Second Circuit’s Recent Decision on LIBOR Claims

Brad Karp is chairman and partner at Paul, Weiss, Rifkind, Wharton & Garrison LLP. This post is based on a Paul Weiss client memorandum.

In Carpenters Pension Trust Fund of St. Louis, et al. v. Barclays PLC, et al., one of a recent spate of lawsuits arising out of matters concerning LIBOR, the Second Circuit addressed three pleading issues that frequently arise in securities class actions: loss causation, disclosures that amount to “puffery,” and control person liability. Most significantly, it rejected efforts by the plaintiffs to base a misrepresentation claim on general statements about corporate internal controls that did not specify the particular area in which alleged misconduct later occurred.

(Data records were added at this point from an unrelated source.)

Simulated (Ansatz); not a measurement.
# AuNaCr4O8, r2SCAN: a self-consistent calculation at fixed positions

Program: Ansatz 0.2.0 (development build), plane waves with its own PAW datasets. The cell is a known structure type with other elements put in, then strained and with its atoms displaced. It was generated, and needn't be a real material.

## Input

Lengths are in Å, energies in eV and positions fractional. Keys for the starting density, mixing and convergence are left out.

This decision, an appeal from dismissal in the United States District Court for the Southern District of New York, arose from the June 27, 2012 Barclays announcement that it had agreed to pay a total of $450 million in fines to the DOJ, CFTC and FSA in connection with its alleged submission between August 2007 and January 2009 of false LIBORs, which are rates that indicate the price at which a bank can borrow funds and are generally considered to be a marker of a bank’s financial health. Barclays maintained that its submission rates were correct between January 2009 and the June 2012 announcement. Subsequently, plaintiffs, shareholders of Barclays, brought a putative class action against the company alleging that, between August 2007 and January 2009, Barclays had violated Section 10(b) and rules thereunder by knowingly misstating its LIBOR rates. Plaintiffs also brought control person claims against former Barclays officers under Section 20(a) of the ’34 Act, premising liability on the company’s primary 10(b) violations.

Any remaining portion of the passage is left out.